Yesterday I said I'll start answering frequently asked questions as an FAQ series based on experiences I've had and what people typically ask me about the project. (Related blog post available here.) Often I am asked how and why I chose to do a film about the Montagnard people, US Special Forces, and the Vietnam War.
Surry, a friend of mine who served two tours in Vietnam, mentioned a personal project he was working on over dinner one night. Anyone who knows Surry also knows that he usually has a few projects going--and they're always interesting.
We talked about his project. He wanted to capture oral history related to the Vietnam War, recognizing that such opportunities may not be available much longer. The more he talked, the more interested I became.
I realized how little I knew.
There were only two things I could recall about the Vietnam War: it lasted a long time and soldiers who served weren't welcomed home like they were after World War II. I knew even about the U.S. Special Forces and the Montagnard people.
Oh, and I had never made a film. So when I say I was ignorant, I mean really ignorant.

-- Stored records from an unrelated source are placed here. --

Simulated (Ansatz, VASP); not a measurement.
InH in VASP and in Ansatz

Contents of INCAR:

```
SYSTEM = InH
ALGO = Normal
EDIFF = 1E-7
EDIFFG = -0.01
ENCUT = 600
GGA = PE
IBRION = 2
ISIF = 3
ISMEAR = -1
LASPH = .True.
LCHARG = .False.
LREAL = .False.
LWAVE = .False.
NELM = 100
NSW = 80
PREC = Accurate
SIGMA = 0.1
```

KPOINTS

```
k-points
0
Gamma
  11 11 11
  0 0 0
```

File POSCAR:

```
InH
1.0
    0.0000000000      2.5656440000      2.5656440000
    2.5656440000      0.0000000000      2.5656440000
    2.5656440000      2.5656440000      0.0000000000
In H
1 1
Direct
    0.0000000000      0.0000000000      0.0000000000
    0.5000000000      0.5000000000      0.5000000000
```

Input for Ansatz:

The ignorance made me curious, though. Because I didn't know much, I wanted to know more. The subject matter presented itself when Surry and I chatted that night in 2008.
I told Surry that he should make it into a film, because more people needed to know about these things. It was important to our nation's history, but wasn't common knowledge. It seemed important.
Surry asked me if I wanted to make the film. I said yes.
And that's how Abandoned Allies began.